Battle of the Blah: O’Nan’s Debut Stale Quirk
Actor Ryan O’Nan makes his screenwriting and feature directorial debut with Brooklyn Brothers Beat the Best, which, try as it might, never manages to get beyond a middling mentality. O’Nan and several co-stars do manage to squeeze some charm into the struggling picture, but are too often bogged down by a weak scenario, one we’ve seen so many times before that quirky charm isn’t enough to fuel it along or necessitate its existence. And according to one’s tastes, the original music for the film isn’t half bad, but unfortunately, steals the show.

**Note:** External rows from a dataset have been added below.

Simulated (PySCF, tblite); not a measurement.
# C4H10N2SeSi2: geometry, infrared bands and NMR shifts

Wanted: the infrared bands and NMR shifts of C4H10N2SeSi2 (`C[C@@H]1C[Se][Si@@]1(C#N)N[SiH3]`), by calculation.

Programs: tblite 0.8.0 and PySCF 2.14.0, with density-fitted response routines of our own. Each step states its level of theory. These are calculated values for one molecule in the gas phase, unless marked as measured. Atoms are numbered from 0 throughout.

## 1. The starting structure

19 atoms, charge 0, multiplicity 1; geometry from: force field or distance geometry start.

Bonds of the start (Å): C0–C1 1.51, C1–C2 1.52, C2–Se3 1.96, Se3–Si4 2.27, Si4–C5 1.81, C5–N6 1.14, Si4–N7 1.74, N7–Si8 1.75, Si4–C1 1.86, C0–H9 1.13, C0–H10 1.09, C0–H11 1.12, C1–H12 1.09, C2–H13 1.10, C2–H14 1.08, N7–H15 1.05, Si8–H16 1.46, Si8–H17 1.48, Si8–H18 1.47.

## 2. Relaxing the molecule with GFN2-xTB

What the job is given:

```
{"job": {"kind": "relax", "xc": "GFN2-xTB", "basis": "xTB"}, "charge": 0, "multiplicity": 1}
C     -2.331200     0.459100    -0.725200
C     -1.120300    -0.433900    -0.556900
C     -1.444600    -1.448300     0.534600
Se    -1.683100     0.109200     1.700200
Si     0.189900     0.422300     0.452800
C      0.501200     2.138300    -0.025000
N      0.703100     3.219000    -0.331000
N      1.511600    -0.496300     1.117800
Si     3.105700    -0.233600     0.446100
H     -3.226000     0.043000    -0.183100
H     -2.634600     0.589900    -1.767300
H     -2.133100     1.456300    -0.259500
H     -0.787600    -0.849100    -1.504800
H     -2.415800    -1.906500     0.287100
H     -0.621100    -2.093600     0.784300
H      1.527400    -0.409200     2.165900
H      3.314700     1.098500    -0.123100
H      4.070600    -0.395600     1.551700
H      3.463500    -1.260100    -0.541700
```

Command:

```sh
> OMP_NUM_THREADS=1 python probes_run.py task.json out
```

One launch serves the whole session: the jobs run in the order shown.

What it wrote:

After getting kicked out of another band, this time by Kyle (Jason Ritter, who prefers to write songs about monsters), for having songs that are too “sad” and serious, Alex (Ryan O’Nan) meets further injustice during a “gig” playing for handicapped children. His lyrics cause one of the children to stab him with a fake knife while he croons at them about death dressed as a pink moose. Furthermore, this is all compounded by a recent breakup and his completely irresponsible choice to take this “gig” and get fired from his vague office job by boss, Jack (Christopher McDonald). But just when life seems to be nothing but a shit sandwich, along comes Jim (Michael Weston), a sort of idiot savant, who has been stalking Alex since he saw him in a show with Kyle. Hearing Alex was kicked out of his band, Jim decides to get Alex to travel from the East coast to California, playing gigs along the way. Jim, whose musical instruments can all be purchased at Toys-R-Us, somehow convinces Alex, and the two drive off, eventually picking up a punkie groupie named Cassidy (Arielle Kebbel), who describes Alex’s lyrics as something Bowie would’ve written when he was six. Another observer describes them as “The Shins meets Sesame Street.” Of course, a romantic engagement develops between Cassidy and Alex and a minor tiff with Jim sends Alex for support from his conservative older brother (Andrew McCarthy).
A lot of people might owe O’Nan favors (or vice versa), with an astounding amount of well known cameos, from Wilmer Valderrama, Christopher McDonald, Jason Ritter, and Melissa Leo all popping up for a sequence. And not to mention Andrew McCarthy in a slightly larger role as the older, Fundamentalist Christian brother to our protagonist. But all the stars in a clear lit sky would fail to elevate the proceedings above the mediocre mark. There’s a lot going on outside the lens that O’Nan won’t show us, including two violent episodes that get referenced and described repeatedly (like Alex punching a handicapped child repeatedly or choking a co-worker). But worse, there’s plenty of scenes where the dialogue feels stale, rehearsed, and over thought, with some lines falling so flat one expects to hear a laugh track rushed in. The film continually paints characters in extremes, such as the juxtaposition of Alex and his Christian brother, a man who won’t even allow the word ‘homosexual’ to be uttered in front of his child, or how one is either purely corporate or so creative they can’t retain steady employment. Add to that a mountain of clichés (a real estate is like chess speech; dopey frat boys of Theta Beta Potata) and you won’t realize how long you’ve been cringing until you get to the next song. On a lighter note, Weston and O’Nan do make a likeable duo, and they have an odd charm together on screen. And kudos to O’Nan for being well meaning (playing at a frat house, Alex announces that they will play a song for boys who like girls and girls who like boys, while Jim adds that their music can also be enjoyed by boys who like boys), but this isn’t enough to carry Brooklyn Brothers Beat the Best beyond another story about two white and creative heterosexual men trying to live the dream.